TL'DR: There are title belts but no playoff or championship in the traditional sense.

3. Is it fake and do they acknowledge that?
It is very much fake, matches are predetermined and everyone on screen is playing a character on some level and wrestling fans know that. WWE acknowledges their performers not as wrestlers but as "sports entertainers" which they do to make it clear that everything is scripted. However on the shows themselves they do not break what is known as kayfabe, which is the term for acting in storyline and like your character. the crowd cheers along because it is fun and part of the deal of going to a wrestling show.

TL'DR: It's fake and everyone pretends it is real b/c it's fun.

4. How did it become fake?
This is a long story but essentially people who ran wrestling promotions had legitmate contest but realized that people would rather see a good guy face a bad guy and eventually overcome him then actual sport and made more money with scripted matches.

TL'DR: More money in fake stories then real sport.


5. Is it worldwide and is mexican and Japanese wrestling fake too?
The wrestling styles differ in different countries, but the answers to all parts of this question are yes.

TL'DR: Yup.

6. Is it all one big league?
No. For a long time wrestling was regional and different companies ran different territories without infringing on each others space too much. More popular dudes like Andre The Giant would go and travel around but most people worked in a single territory for most of their career. That is until Vince McMahon Jr. took over his father's company, the WWF, and started taking other territories talents more agressively and also got a TV deal. This is the beginning of the modern idea of wrestling, with WWF (later renamed to WWE) as the biggest wrestling business in the world, but other wrestling promotions and companies still exist and in the 90's a company called WCW actually beat WWF in ratings and was a rival for a long time (WCW was what you were watching when Hogan became a bad guy OP) however, mismanagement lead to WCW going under in the early 2000's, when it was then bought for a comparitively cheap price by the WWE.

Right now worldwide the biggest promotions in each of the major wrestling countries are WWE for the US and overall world wide, New Japan Pro Wrestling (NJPW) for Japan and Asistencia Asesoría y Administración (AAA) for Mexico.

TL'DR: No, there are many seperate promotions worldwide.

7. How do they decide who are good guys and bad guys?
Typically either a wrestler will make a character for himself or the person writing and running the promotion they are in will make a character for them to play. Vince McMahon is infamous in more recent years for heavily scripting the wrestlers promos (the times they talk rather then fight) and overall stifling creatvity from wrestlers themselves by having total creative control on who does what and when. Oftentimes characters will switch roles from good guys to bad guys or vice versa if they are stagnating in popularity in their current role or if the story demands it.

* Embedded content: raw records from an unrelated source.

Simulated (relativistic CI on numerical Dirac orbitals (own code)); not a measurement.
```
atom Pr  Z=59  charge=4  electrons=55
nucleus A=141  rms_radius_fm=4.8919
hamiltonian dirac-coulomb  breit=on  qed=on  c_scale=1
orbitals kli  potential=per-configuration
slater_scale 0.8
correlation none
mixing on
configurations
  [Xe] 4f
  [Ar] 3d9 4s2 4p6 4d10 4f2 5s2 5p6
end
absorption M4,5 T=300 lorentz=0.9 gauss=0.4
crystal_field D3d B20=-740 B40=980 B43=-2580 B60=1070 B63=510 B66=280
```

TL'DR: The writers or wrestlers themselves. Specifically Vince Mcmahon in the WWE.

Also, about Goldberg, he eventually did lost and had his last match at wrestlermania tourney against former WWE Champ and former UFC Champ Brock Lesnar.
 

phaonaut

Member
the first one you linked, I'm reading comments - the guy fucking died? Holy shit

No he didn't die, at least not that night. The story is basically a 17 yr old lied about his age and experience in order to wrestle with New Jack. New Jack cut him really deep, to the bone if New Jacks story is accurate, with a surgical scalpel. The guy freaked really bad and started screaming.
 

Krejlooc

Banned
It's a little bit of both. If you watch enough wrestling you can kind of begin to see how people get "hit" without getting hit, but in the mid/late 90s it was not unusual to see someone get straight up clocked with a chair. Granted, they've always been flimsy, thin stadium style chairs but enough of those can do some damage over time.

Another example of how these guys "fight" is the fact that you will never see a wrestler actually punch someone with a closed fists. It's always an open hand "chop" or slap, or a forearm or something because that's waaaaay safer for both parties.

This is always what I assumed. I did a student movie in college and they had us punch a dude with our fists in a way that looked brutal and actually sounded rough IRL (before they did editing) but didn't hurt either of us.
 
That kind of sucks that they squandered their opportunity to have a huge cross over. I was a big fighting game fan at the time, and when Capcom vs SNK and SNK vs Capcom came out, it was like worlds colliding. One of the biggest events in video games for me.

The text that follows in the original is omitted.